I’m trying to use accelerations to speed-up query execution time, but I have a hard time understanding what is going on. Here is my set-up:
Dremio runs on an industrial PC (windows 10) with 256 GB RAM + 500 GB drive
I have one NAS source which contains a collection of parquet files :
My fact table is 1 folder with 200 partitionned files (450 millions records), whose columns are essentially a bunch of IDs and a few measures.
Then I have 5/6 “decoding” tables that are generally fairly wide (up to 50 columns) and occasionally pretty long as well (the smallest has 200 records, the largest 30 millions)
I have created a logical view MY_VIEW with all the joins whose definition is something like:
SELECT facts., decod1., decod2., decod3., decod4.*
LEFT JOIN decod1 ON = facts.DECOD1_ID = decod1.ID
LEFT JOIN decod2 ON = facts.DECOD2_ID = decod2.ID
LEFT JOIN decod3 ON = facts.DECOD3_ID = decod3.ID
LEFT JOIN decod4 ON = facts.DECOD4_ID = decod4.ID
I have tried to accelerate this view but I ran out of memory (I know I’ll have to go for aggregate reflections, but I’m not sure yet which fields I should put in)
Then I tried to execute the following query:
SELECT dim1, sum(measure1) FROM MY_VIEW GROUP BY dim1
which runs in about 2 minutes. I was somehow in the hope that, since I have left joins everywhere, the query planner would do the necessary to keep IO as low as possible.

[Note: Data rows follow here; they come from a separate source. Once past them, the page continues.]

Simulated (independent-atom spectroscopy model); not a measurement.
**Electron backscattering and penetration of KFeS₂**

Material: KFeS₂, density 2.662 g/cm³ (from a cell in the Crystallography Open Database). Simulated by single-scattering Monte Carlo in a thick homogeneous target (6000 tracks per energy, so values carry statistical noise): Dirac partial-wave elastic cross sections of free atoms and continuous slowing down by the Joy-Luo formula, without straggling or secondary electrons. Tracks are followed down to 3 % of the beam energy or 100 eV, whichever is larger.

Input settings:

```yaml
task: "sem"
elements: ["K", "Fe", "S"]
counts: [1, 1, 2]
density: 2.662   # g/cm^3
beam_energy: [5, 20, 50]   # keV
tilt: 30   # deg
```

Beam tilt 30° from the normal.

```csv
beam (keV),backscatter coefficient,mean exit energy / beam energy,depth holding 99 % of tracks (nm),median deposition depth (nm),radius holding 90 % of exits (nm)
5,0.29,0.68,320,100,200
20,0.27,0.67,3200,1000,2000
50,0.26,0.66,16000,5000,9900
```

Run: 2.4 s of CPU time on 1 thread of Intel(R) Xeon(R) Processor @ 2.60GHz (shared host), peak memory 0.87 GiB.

Now when I run the query not using the view:
SELECT decod1.dim1, sum(facts.measure1)
FROM facts LEFT JOIN decod1 ON facts.DECOD1_ID = decod1.ID
GROUP BY dim1
which runs in 6s
Then I thought it may be that the query planner can’t read properly my files metadata (because the parquet files have been generated using pyarrow), so I’d try to accelerate separately each table (de fined as a view SELECT * FROM facts for instance). It absolutely didn’t help improve the query time.
Hence my questions :
- I’ve noticed that the slow version of the query had many accelerations to choose from, but ultimately chose just one (qualifying the others as too expensive). However I would have guessed that using these accelerations, while expensive, whould generally cost less than reading the source file. Has Dremio really the ability to use several accelerations to serve a query (so far I’ve never seen that happen) as stated in your doc, or is it something on your roadmap ?
- Is it any useful to create one for one accelerations on my source data (in the end if I understand correctly Dremio acceleration create under the hood the same kind of parquet files, except that you may have forked early on from Arrow to match Dremio specific requirements) ?
- Side question by the way, do you use any compression codec for the accelerations ? Is it configurable ?
- And finally, do you understand why my initial query is that slow compared the other one (as they are functionally equivalent and yield the same result)
I enclose the query profile which I assume should be helpful if you have time to investigate
Romain7c01fddf-984e-4837-8eec-110def8ae800.zip (86.4 KB)